Lee is comfortable operating out of the high post, and he's a terrific weapon in the pick-and-roll—two areas Faried struggles in. As a polished offensive product, Lee could work well in tandem with the much wilder McGee.
Plus, getting rid of the unknowns surrounding Gallinari's health would be a nice pressure release for the Nugs.
Golden State Warriors Get: F Ersan Ilyasova, F John Henson
Milaukee Bucks Get: F David Lee
Why Golden State Does It
The Warriors stand to save a bundle on this exchange, with Ilyasova under contract for just two more fully guaranteed years at an average of $8 million a pop and Henson still on his dirt-cheap rookie deal.
But more than that, Golden State gets the potential big shooter it needs in Ilyasova and a really intriguing young defensive option in Henson.

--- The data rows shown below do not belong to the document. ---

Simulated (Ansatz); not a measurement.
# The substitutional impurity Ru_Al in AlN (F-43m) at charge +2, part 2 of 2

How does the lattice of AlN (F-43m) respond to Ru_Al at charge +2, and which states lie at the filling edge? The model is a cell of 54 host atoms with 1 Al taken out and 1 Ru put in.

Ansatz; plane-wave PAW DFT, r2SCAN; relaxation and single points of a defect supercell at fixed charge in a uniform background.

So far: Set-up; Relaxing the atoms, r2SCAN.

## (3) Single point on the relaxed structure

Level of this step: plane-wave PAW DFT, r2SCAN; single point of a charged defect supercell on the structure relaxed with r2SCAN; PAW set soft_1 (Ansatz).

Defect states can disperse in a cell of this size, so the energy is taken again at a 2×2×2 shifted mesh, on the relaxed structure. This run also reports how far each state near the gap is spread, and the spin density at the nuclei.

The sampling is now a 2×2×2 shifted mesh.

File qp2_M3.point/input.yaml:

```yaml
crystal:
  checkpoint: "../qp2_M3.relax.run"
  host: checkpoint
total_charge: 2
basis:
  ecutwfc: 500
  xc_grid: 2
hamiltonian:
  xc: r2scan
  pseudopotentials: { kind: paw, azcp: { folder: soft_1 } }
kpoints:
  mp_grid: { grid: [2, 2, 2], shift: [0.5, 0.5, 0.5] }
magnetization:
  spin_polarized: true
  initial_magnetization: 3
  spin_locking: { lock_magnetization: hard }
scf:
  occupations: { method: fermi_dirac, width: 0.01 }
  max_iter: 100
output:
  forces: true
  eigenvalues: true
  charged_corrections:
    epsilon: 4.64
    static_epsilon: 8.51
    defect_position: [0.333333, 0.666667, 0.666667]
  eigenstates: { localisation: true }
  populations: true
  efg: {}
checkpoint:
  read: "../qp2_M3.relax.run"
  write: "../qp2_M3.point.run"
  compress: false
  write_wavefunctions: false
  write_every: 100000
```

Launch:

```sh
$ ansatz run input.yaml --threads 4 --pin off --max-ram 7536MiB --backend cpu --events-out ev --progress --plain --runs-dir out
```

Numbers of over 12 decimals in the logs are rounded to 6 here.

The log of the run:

Depth was an issue for the Warriors during the 2013-14 season, and the imported Bucks duo would be a significant rotation upgrade over Marreese Speights and Jermaine O'Neal, both of whom logged significant minutes this past year.
Overall, the Warriors cut costs, address a couple of needs and add flexibility. Win, win, win.
Why Milwaukee Does It
Go ahead and try to name a reliable frontcourt scorer on the Bucks. It's fine, I'll wait...
You can't. There's just nobody on Milwaukee's roster who can put the ball in the hole reliably. Lee can do that, and he'd also inject some much-needed veteran experience into a rebuilding club.
Milwaukee is committed to a young, raw core of Larry Sanders, Giannis Antetokounmpo and Brandon Knight, but you can't just leave those young guys out there alone. A player like Lee could stabilize the offense, help his teammates grow and give fans a reason to show up to the game.
Plus, he's only under contract for another two years. So Lee wouldn't necessarily gum up Milwaukee's larger rebuilding plans.